Introduction to training TIDIGITS
TIDIGITS is a comparatively simple connected digits recognition task. Like for many well-known corpora, Kaldi includes a example script for it. It is fairly typical for the example scripts – though simpler than most.
The example script can be found in
kaldi-trunk/egs/tidigits/s5/ all other scripts referred to here are relative to that path. Kaldi example scripts are all written to be run from that path (or it equivelent in other examples) even if they are located in a subfolder.
Kaldi example scripts should only be run in
bash – they will not necessarily work in other POSIX shells.
Be aware that a lot of the recipe code is shared between WSJ (Wall Street Journal), and all the other examples (including TIDIGITs).
steps/ folders in most of the example folders (including that for TIDIGITs),
is a symlink to the matching folders in the WSJ example. You can very well make use of these scripts in your own recipes.
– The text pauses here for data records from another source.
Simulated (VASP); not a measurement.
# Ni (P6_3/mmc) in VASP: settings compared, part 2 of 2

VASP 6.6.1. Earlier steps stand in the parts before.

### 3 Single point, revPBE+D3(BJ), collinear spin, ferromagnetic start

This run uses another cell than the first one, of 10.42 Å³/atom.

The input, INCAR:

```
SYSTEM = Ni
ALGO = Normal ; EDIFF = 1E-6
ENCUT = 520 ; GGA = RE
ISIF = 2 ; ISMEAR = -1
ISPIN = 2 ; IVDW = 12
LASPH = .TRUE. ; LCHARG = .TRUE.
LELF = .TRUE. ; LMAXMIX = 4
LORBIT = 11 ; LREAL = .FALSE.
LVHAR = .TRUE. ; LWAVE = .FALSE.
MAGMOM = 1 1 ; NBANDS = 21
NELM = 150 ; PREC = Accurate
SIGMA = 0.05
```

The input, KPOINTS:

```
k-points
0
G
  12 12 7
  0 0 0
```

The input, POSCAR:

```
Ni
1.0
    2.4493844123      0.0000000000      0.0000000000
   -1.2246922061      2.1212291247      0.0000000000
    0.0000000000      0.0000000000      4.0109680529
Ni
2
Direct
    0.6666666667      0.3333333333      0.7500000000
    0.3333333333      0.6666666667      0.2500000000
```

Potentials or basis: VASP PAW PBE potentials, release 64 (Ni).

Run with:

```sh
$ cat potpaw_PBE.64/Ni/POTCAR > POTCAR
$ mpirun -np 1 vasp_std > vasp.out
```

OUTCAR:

The official Kaldi tutorial is not perfect (yet), but is a valuable resource. It is linked to in various sections throughout this document.
The Major Steps
There are Four Steps to applying Kaldi to a task such as this.
- Data Preparation:
- Locating the datafiles
- Parsing its annotations (e.g. Speaker Labels, Utterance Labels)
- Converting the audio data format
- Language Preparation:
- Create Lexicon (Phoneme/Word dictionary)
- Create Grammar (Word Language Model)
- Training Speech Recognizer:
- Training the GMMs
- Building the HMM graph
- Evaluating the Speech Recognizer:
- Decoding and building the lattices
- Interpreting the results
The full process can be carried out by running
bash run.sh. Though you most likely need to edit at least the TIDIGITs path, and the
cmd.sh(so that it is set to run locally, not on a cluster).
These instructions also briefly touch on some of the option that might be needed in more complicated tasks. They also go into some detail on things which are not done by the
run.sh script, for example outputting utterance recognition lattice diagrams. The instructions do not provide any kind of solid introduction to HMMs or GMMs. Nor to bash or awk.